For applications not requiring the two dimensional area of our InstaSpec™ CCD systems, but needing the versatility and superior resolution not afforded by our integrated minispectrometers, LineSpec^TM Spectrometers are a smart alternative. Gratings and slits are interchangeable so you can re-define the usable spectral range and resolution, as your needs change.
LineSpec^TM Spectrometers are made up of our MS125™ 1/8 m Spectrograph and an external 2048 CCD or 1024 CMOS array. We also offer the array detectors separately, for mounting to other Oriel Spectrographs.

What Makes up a LineSpec™ Spectrometer?

We offer two models of LineSpec™ Linear Arrays, a 2048 pixel CCD detector and 1024 pixel CMOS detector. Both systems include everything you need to begin work:

• MS125™ Spectrograph
• Your choice of grating
• Your choice of entrance slit with input slit holder
• 2048 CCD or 1024 CMOS detector with mounting flange
• LineSpec™ Software

MS125™ Spectrograph

We chose the MS125 as the spectrograph for these systems, because of its high resolution and throughput, economical price, and compact size. The MS125 is a micrometer driven, 1/8 m (120 mm), focal length instrument.

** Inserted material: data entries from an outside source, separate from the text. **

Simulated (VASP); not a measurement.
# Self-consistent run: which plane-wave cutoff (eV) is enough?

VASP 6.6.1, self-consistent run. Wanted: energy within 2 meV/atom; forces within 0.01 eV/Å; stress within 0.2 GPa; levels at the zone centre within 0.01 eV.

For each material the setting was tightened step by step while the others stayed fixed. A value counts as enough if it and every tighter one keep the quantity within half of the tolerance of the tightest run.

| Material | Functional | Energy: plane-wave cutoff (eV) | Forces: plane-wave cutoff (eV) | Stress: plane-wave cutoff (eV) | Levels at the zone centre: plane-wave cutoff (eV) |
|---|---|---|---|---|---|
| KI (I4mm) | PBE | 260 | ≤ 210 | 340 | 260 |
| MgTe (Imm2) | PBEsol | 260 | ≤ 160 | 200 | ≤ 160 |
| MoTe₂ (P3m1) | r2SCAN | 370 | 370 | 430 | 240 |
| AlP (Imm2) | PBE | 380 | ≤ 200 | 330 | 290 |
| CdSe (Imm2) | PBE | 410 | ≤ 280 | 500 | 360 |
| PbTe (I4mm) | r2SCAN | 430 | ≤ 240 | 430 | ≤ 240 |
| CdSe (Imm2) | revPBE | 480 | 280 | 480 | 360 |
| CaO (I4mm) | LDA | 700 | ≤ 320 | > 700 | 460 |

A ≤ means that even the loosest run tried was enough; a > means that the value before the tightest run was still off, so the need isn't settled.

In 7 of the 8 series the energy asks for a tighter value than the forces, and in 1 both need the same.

Table 1 Grating Options for LineSpec Linear Array Spectrometers

Fig. 1 Quantum efficiency of CCD and CMOS Detectors.

CMOS vs CCD Detectors

A key performance parameter determining the choice of CMOS or CCD is the maximum S/N achievable by the detector. Maximum S/N is achieved when the detector is close to saturation and the shot noise is much higher than all the other noises. For example, if one has a signal strong enough to saturate the well in the shortest exposure time, then the dark signal noise contribution is negligible, and as the readout noise adds orthogonally to the shot noise, it too has negligible contribution. To make a high resolution measurement of a signal level, a better S/N than the expected resolution of the measurement, is required. Consider trying to measure a 0.3% change in the intensity of a spectral line. Ideally, the S/N should be at least 5X better than the difference being measured and therefore a S/N of 0.3%/5 = 0.06%, or 0.06 in 100, which is 1667:1, is desired. One can only achieve this S/N level with a detector with a well capacity >1667 squared, i.e. >2,780,000 e. No CCD can achieve this S/N ratio in a single measurement, but a CMOS can. It should be noted, however, that a CMOS detector is less sensitive than a CCD so stronger signals are required with a CMOS than with a CCD.

The key differences between the CCD and CMOS detectors are sensitivity and dynamic range. Because the CCD pixels are 2.9X larger than the CMOS pixels, the CCD sees 2.9X more light. The CCD’s much larger gain makes it 23.4X more sensitive. Overall, the CCD is 2.9 x 23.4 = 67.9X more sensitive than the CMOS detector. The CMOS detectors have a well capacity that is 24-30X greater than the linear CCDs, and so the signal to noise ratio of a CMOS detector ~4X greater than for CCD detectors.

In short, CMOS detectors have application for high signal, high dynamic range and high S/N measurements, whereas CCD detectors are for low signal measurements.

LineSpec Data Acquisition and Control Software

The LineSpec software (included with each spectrometer or stand alone array detector) is an intuitive instrument control and data acquisition software that runs under Windows 98/W2K/XP. The software supports routine spectroscopic measurements and data acquisition, such as: continuous, single and averaging scans; absorption, transmission and emission spectra; irradiance measurements. We also supply optional LabView Drivers and an OEM Development Kit.

Calibration Accessory

To ensure wavelength accuracy, we recommend using a known set of spectral lines, such as our 78822 HgAr Calibration Set, and letting the LineSpec™ software fit a standard quadratic regression through the known peaks. The 78822 includes a power supply, a mounting adapter to couple the lamp to the MS125™, and a HgAr calibration lamp.

Fig. 2 Transmittance spectra of BG36 Schott Glass Filter taken with 78871 CMOS Spectrometer. The MS125™ Spectrograph used a 400 l/mm grating blazed at 500 nm, and a 50 µm input slit. Integration time = 50 ms, averaging = 1 and 500 (noted on the inset graph).